Derision and death threats
The Warsaw Treaty recognised the border between Germany and Poland. This caused Brandt’s political opponents to deride him as a politician who had ‘surrendered’. However, the surrender no longer applied to territories that had in fact not been owned for 25 years; it applied to the fact that the claim on them was now being surrendered. This led to Brandt and his FDP foreign minister Walter Scheel receiving death threats in Germany. According to Brandt, the treaty would draw a line under the suffering and sacrifice of an iniquitous past and build a bridge between the two nations and their people.
The Warsaw Treaty was preceded by the Moscow Treaty, signed in August 1970 in St Catherine’s Hall at the Kremlin. In it, both countries committed to promoting the process of détente in order to normalise the situation in Europe. A desire for reconciliation shines through the Warsaw speech quoted above. The speech and the treaty to which it applies are an example of great political courage; it was a bold and a necessary undertaking. The rift with the Eastern bloc that Brandt overcame through the treaties with Eastern Europe was even deeper than the rifts that are opening up with Moscow today. Brandt did not complain about the lack of trust but tried to overcome mutual distrust and build trust with his policies. Today, no politician of his stature dares to be so bold.

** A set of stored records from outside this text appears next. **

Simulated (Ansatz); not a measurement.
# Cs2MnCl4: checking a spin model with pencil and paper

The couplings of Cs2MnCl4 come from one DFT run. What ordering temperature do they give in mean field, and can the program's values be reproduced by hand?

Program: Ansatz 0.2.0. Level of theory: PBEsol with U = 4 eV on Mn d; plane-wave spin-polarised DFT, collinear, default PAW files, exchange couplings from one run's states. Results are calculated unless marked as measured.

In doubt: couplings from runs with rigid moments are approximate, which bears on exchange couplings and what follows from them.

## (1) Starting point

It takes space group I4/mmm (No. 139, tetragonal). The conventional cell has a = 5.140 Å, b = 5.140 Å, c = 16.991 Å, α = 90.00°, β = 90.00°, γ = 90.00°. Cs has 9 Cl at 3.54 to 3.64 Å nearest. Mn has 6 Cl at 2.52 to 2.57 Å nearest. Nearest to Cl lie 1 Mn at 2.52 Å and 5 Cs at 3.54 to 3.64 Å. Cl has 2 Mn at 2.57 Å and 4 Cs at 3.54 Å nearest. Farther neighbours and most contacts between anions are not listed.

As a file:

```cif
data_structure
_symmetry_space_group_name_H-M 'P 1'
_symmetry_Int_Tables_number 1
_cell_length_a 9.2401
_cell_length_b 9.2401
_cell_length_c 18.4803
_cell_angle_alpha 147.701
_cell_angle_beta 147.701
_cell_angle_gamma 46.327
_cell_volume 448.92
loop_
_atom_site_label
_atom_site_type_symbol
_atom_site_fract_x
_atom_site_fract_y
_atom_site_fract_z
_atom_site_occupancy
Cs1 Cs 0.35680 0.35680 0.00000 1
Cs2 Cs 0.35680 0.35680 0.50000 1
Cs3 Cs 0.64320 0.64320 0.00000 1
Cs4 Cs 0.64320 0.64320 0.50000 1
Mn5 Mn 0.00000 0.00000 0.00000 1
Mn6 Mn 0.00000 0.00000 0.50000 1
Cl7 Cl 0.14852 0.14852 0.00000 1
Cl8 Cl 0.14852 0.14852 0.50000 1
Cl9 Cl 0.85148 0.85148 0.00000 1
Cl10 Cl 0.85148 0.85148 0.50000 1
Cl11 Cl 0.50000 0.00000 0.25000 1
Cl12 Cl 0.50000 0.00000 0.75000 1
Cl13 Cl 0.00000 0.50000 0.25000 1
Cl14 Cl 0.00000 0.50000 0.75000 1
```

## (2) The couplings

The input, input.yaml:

Willy Brandt’s government policy declaration of October 1969 contains the central message: ‘We want to be and become a people of good neighbours – domestically and abroad.’ Meanwhile, today’s shared European house looks a little like the station at Bayerisch Eisenstein during the Cold War. Here, on the Czech border, the border with the Eastern Bloc, a wall cut the station concourse in two. The toilet was in the east. in 1991, Helmut Kohl reopened the border station.
Now it is time for the reopening of Europe. Russia is part of it, despite the weight of accusations against Moscow today. How can policy be rebooted in light of the Afghanistan debacle? Life lives with and from rituals; and rituals live from their repetition and from staged memory. Rituals respond to expectations, they also create expectations, and when these are not met, it is disturbing. It was disturbing that politicians abandoned the Bundeswehr when the last soldiers returned from Afghanistan on 30 June. After all, they weren’t just returning from a manoeuvre, they were coming back from a twenty-year war.
The Bundeswehr is a parliamentary army because the Bundestag decides on its deployment. But of those who had sent the Bundeswehr into action, no-one showed up. It’s nice to be seen with winners. But not with losers.
150,000 troops were deployed there, and 59 lost their lives. This military engagement cost 12.5 billion euros. So for the last soldiers who landed at Wunstorf air base near Hanover, it was all for nothing? After the withdrawal from Afghanistan, it was a quiet homecoming for 264 servicemen and women. No President, no Chancellor, no defence minister. The Bundeswehr is a parliamentary army because the Bundestag decides on its deployment. But of those who had sent the Bundeswehr into action, no-one showed up. It’s nice to be seen with winners. But not with losers.